Salamander is the latest program from Andrew John Glaister. He spoke to Simon Rockman about his life and programming projects

THE Salamander coin-op machine has been drawing the crowds in the arcades since its first appearance. In essence it is a beefed up Nemesis, a scrolly shoot 'em up with a host of additional weapons. One of the main attractions is that Salamander is a two player game. Two friends can pilot ships through the alien territory together. Unfortunately this has been dropped from the home computer versions.

The arcade machine has megabytes of memory and a 32 bit 68000 processor - you can't really expect a 64k, 8 bit, Z80 machine to be able to mimic that. Still, the CPC version does a pretty good job.

Andrew Glaister was the archetype whizz kid programmer of a few years back. Now 21, he lives in Crawley, Surrey with his mother and a cat Bill. "There used to be a Ben", he says, "but he got into one cat fight too many. Bill is a clever cat, he'll nip out to the hall when the phone rings so he can sit on your lap as you take the call". Andrew"s first computer only had eight switches, he designed and built it
himself. "It had 31 bytes of ram, and I never filled it up."

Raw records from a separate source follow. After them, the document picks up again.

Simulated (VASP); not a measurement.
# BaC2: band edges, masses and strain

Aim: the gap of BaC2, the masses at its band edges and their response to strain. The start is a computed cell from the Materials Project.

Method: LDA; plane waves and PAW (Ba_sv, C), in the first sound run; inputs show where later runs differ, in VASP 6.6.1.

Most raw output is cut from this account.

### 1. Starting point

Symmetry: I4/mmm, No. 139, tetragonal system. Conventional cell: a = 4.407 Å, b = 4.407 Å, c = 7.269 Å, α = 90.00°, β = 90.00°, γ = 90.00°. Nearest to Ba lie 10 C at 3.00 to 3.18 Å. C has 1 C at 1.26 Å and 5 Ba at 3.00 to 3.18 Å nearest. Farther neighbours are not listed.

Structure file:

From there he progressed to a computer built from a kit, that had a hexadecimal keypad, but the first machine he had which anyone would really recognise was a ZX81. He wrote a few games for this, including Invaders and Meteor. Then when the Spectrum was announced he decided that it would be his next machine.

Unfortunately there were long delays in Spectrum deliveries. Andrew spent the months writing a Defender type game on paper. He called it Orbiter. When the black beastie turned up, Andrew keyed the hex in and stole a march on the programmers who only started when the computer arrived. But there were problems with working like this. "I didn't know how to produce sound from machine code, so every time you shoot an alien the program jumps into Basic, does a BEEP and returns", he admits.

Orbiter was sold by Silversoft and was a huge success. Perhaps this shows the roots of Salamander. There were other games in between, of course, mainly on the Spectrum. Andrew wrote the first two sections of The Fourth Protocol: "It had some great windowing routines -1 may well use them again", Empire for Firebird - "They might release it on the Amstrad one day - they keep on threatening to put it out on Silver" - and Comet, of which he says: "It was either a couple of months late or 76 years too early".

As I doubt that the CPC will be around then, I think they missed the boat. He has a number of other programming projects to his credit. If you have an RAC card it will have been printed by Andrew's program.

The game

Salamander is a Konami game, and Andrew has worked for Konami before - he converted Jailbreak to the Spectrum. Salam may be Arabic for Peace but Salamander is nothing like peaceful. It's named after the reptile owned by such dignitaries as Labour's Red Ken.

The first attack wave consists of strings of aliens. They don't fire at you, but you have to kill whole formations if you want to pick up bonus weapons. See the weapons chart for details.

Then you start to encounter the planet. It's one of those places which has land both above and below you. Nasty creepy crawlies run along the surface, the missiles come in extra useful for zapping them. Large arms grope at you. With some heavy cannon fire they can be made to disintegrate - but it's not the last you'll see of them.

Next comes a wave of horns. These puncture the air and look like whale bones. Timing is very important here, make sure you dodge them since you won't get an opportunity to top up on special weapons for a while. In a minute a standard ship is gonna look mighty puny.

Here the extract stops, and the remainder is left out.